GPS systems available locally
Published: Sunday | March 8, 2009
Winston Sill/Freelance Photographer
Executive director of Mona GeoInformatics Institute, Dr Parris Lyew-Ayee (left), and colleague Keisha Josephs (right) show off the features of the GPS system to (from second left) Robert Pickersgill, Professor E. Nigel Harris and Dr Elizabeth Ward, at the launch of Jamaica's first GPS navigation system. The event was held at the Senior Common Room, University of the West Indies, Mona campus, last Thursday.
Brian Bonitto, Editor - Overseas Publications
ARE YOU unsure of your destination but need to get there on time? Forget the cumbersome road maps or the need to ask directions: just plug in your coordinates and drive.
That's how easy it is, courtesy of the Global Positioning Satellite (GPS) navigation system.
The technology was introduced to Jamaica at a function held on the grounds of the Senior Common Room at the University of the West Indies (UWI), Mona campus, last Thursday.
Head of the project, Dr Parris Lyew-Ayee, was very upbeat about the practicality and purpose of the device.
"It's user-friendly and for anyone who can get lost," he said. "Housewives can use it ... expatriates and diplomats, tourists, taxi men and auto dealers ... "
Lyew-Ayee, who is the executive director of Mona GeoInformatics Institute, highlighted the safety aspects of the gadget as well.
"We have preprogrammed the system to avoid crime hot spots," he said. "Let's say you're in Kingston and want to reach Ocho Rios ... while going through Spanish Town would be the shortest route ... the system would give the Spanish Town bypass as the option."

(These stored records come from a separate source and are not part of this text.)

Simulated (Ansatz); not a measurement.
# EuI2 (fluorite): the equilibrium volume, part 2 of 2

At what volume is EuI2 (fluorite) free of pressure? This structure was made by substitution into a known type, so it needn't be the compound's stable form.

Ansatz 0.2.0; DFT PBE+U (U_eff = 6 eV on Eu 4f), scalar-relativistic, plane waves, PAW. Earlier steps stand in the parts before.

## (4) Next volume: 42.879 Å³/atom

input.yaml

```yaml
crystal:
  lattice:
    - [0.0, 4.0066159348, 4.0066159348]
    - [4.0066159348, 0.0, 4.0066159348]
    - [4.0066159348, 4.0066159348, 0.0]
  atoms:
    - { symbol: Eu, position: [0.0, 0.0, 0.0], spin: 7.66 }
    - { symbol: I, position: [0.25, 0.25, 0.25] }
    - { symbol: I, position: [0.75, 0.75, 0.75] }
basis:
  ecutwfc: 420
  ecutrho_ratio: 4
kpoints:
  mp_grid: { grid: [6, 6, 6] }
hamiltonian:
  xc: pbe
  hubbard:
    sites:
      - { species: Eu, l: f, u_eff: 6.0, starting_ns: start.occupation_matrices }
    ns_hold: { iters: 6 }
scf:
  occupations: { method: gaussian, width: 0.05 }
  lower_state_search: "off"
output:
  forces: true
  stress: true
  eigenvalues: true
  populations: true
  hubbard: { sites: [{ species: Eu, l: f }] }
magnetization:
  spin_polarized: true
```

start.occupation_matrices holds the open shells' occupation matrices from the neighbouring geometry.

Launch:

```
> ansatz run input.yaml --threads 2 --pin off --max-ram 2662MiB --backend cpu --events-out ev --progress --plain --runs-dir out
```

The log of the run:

GPS system was developed by the United States Department of Defense and was intended for military use. It, however, went worldwide in the 1980s. The technology enables GPS receivers to determine their current location, the time, and their velocity.
According to a UWI press release, the system features 10,000 Jamaican roadways and 69 categories, including police stations, attractions, banks, post offices, gas stations and restaurants.
"It also features cemeteries, churches and dental offices," he added.
The executive director said that the multimillion-dollar project took two and a half years.
"The project was funded from money we generated by doing work outside," he said. "We then reinvested it into the research and development of this project."
But will this technology take off locally?
"The possibilities are endless," the executive director said. "Business cards will have your GPS coordinates, so too party promotions will have coordinates ... there will also be opportunities for importers of the device."
How do you go about getting this thing?
"If you possess the device (GPS), all you need to get from us is the chip ... and this costs US$115," he said. "One cost, no set-up fee, no monthly fee."
Lyew-Ayee said that the device can give directions in various languages, which includes French, Chinese and Portuguese.
"The Jamaican accent is coming," he said.
Distributed by JAA
The Jamaica Automobile Association (JAA) is now distributing the devices on which the map of Jamaica will be loaded in a partnership arrangement. Fidelity Motors, distributors of Nissan, will provide the system as well as a tracking device free with any purchase of a vehicle before the end of this month.
If there are no major potholes for Lyew-Ayee's project, questions such as 'Are we there yet?' may be a thing of the past.